Evacuations lifted for flooded California wine country towns

Residents begin to take stock of damage, mop up after water recedes

By JOSH EDELSON and OLGA R. RODRIGUEZ, Jssociated Press
Published: March 1, 2019, 4:55pm
6 Photos
Farmhand Deli co-owner Jason Flint surveys the damage inside his restaurant Friday along River Road in Guerneville, Calif., as flood waters from the Russian River continue to recede.
Farmhand Deli co-owner Jason Flint surveys the damage inside his restaurant Friday along River Road in Guerneville, Calif., as flood waters from the Russian River continue to recede. josh edelson/Associated Press Photo Gallery

GUERNEVILLE, Calif. — Jason Flint prepared for flooding in Northern California by putting his deli’s valuable equipment on pallets and milk crates stacked several feet above the ground.

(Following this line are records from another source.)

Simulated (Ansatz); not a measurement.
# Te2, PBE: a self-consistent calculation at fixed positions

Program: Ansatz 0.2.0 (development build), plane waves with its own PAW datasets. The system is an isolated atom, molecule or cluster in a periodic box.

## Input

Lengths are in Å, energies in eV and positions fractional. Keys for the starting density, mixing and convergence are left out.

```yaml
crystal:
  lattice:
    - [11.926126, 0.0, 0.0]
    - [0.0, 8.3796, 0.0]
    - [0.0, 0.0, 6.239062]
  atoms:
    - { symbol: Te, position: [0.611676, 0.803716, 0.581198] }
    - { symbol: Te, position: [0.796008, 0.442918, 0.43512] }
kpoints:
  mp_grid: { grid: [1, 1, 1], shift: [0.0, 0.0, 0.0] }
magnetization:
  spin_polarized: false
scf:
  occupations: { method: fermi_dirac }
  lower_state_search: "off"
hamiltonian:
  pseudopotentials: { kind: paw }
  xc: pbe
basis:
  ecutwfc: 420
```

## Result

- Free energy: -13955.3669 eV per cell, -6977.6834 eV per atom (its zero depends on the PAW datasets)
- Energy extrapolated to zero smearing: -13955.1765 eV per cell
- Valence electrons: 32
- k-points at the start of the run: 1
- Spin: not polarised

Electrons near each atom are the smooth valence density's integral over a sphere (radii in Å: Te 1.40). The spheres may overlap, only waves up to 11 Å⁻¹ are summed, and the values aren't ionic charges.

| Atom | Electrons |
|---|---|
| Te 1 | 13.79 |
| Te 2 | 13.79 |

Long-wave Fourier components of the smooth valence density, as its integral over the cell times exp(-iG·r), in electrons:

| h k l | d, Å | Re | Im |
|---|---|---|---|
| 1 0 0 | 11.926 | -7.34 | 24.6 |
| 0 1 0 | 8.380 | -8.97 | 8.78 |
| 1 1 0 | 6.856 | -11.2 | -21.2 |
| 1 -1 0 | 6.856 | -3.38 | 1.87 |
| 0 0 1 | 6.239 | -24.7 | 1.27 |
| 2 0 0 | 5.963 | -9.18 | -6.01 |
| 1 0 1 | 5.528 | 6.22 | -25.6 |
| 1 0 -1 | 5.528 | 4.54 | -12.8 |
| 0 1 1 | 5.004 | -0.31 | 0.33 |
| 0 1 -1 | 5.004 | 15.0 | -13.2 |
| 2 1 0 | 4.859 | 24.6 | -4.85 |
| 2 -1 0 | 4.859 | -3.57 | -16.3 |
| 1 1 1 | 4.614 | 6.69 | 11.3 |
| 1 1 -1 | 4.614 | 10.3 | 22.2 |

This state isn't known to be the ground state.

It wasn’t enough, as he found out Friday when he returned to Guerneville after two days of flooding in Sonoma County’s famed wine country. Mud-covered refrigerators, display cases and food crates were strewn about by 6-foot-high murky water.

“My entire deli is wiped out,” Flint said. “It’s crazy. It’s too much to get my head around this.”

Evacuation orders were lifted and all roads into Guerneville and neighboring Monte Rio were opened Friday, almost three days after being cut off by the rain-swollen Russian River.

Days of heavy rain had left the towns reachable only by boat Wednesday. About 2,600 homes, businesses and other structures in the popular tourist destination were flooded by water up to 8 feet deep and at least 3,500 people were ordered to evacuate.

No one was injured or killed. However, more than 200 miles north, a man drowned while trying to reach his Humboldt County home by walking through about 5 feet of water.

Benito Nunez-Rodriguez, 35, of Ferndale was trying to walk from his job at a dairy farm to his home through up to 5 feet of water Wednesday evening when he was carried away by the fast-moving current, said Samantha Karges, a spokeswoman with the Humboldt County Sheriff’s Office.

Co-workers had tried to encourage Nunez-Rodriguez to spend the night with them rather than cross the flood waters, but he wanted to get home, Joseph Alexandre, manager of Alexandre Family Farm, said Friday.

“We’re all pretty shaken up about what happened and thinking what could we have done differently,” Alexandre said.

On the main road in Guerneville, business owners inspected the damage caused by floodwaters that rose 46 feet Wednesday night.

Chris Reid, a manager of True Value Hardware, said they were able to salvage cash registers, computers, chain saws and other expensive equipment by putting them on the second floor of the two-story building.

But on the ground level, all the shelves were covered in chest-high mud. He and employees washed down rubber boots, brooms, shovels, buckets and other salvaged cleaning supplies and brought them to the sidewalk to sell at a discounted rate.

Locals are accustomed to the river flooding in rainy weather, but not like this, he said.

“The store has gone through all the floods but this is a lot more than we expected,” Reid said.

Sonoma County spokesman Hannah Euser said though evacuation orders were lifted for Guerneville and Monte Rio, residents were encouraged to wait to enter their homes until they are inspected.

“We have a lot of buildings that have taken in water and we will be inspecting them to determine if they are safe,” she said.